Data Parallel DDP From Scratch

DistributedDataParallel is a hook on top of allreduce. Wrap a model, broadcast the initial parameters from rank 0 so every rank starts identical, install a backward hook on every parameter that issues an allreduce of the gradient, and the rest is gradient descent. The whole pattern is 200 lines.
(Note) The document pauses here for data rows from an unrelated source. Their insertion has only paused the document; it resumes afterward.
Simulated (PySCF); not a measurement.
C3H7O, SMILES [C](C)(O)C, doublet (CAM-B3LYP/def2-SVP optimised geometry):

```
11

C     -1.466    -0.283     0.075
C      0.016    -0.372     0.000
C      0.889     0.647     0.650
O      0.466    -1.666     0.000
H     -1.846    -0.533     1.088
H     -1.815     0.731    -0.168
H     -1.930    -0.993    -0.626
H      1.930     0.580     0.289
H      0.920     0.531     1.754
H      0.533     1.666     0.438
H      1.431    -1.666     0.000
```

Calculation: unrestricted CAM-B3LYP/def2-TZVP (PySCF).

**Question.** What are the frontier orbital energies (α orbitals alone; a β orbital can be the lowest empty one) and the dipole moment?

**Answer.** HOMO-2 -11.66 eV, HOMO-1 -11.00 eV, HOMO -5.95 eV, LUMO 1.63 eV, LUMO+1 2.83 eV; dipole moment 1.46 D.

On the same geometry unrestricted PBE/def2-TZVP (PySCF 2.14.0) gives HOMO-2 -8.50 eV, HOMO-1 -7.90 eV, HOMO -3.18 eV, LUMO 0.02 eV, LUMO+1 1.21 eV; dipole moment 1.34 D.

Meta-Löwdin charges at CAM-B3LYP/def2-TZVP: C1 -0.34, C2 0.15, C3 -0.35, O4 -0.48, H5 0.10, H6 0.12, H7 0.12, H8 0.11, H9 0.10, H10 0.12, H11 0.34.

Type: Build Languages: Python Prerequisites: Phase 19 Track C lessons 42-49 Time: ~90 min

Learning Objectives

Wire a DistributedDataParallel-shaped wrapper that broadcasts initial parameters and allreduces gradients after backward.
Spawn N CPU ranks with torch.multiprocessing.spawn over the gloo backend with file-based rendezvous.
Prove gradient-sync correctness by training the same model on the same data sequentially and showing per-step parameter equivalence.
Defend the use of buckets (gradient fusion) and overlap (comm during backward) as the two changes that turn a working DDP into a production DDP.

The Problem

A 1-billion-parameter model with 12 GB of activations does not fit on one consumer GPU. Even when it fits, training takes weeks. Data parallel splits the batch across N ranks, each rank computes the forward and backward on its shard, and at every step every rank's gradients are summed so all N copies stay identical. The summed gradient is what the optimiser steps on.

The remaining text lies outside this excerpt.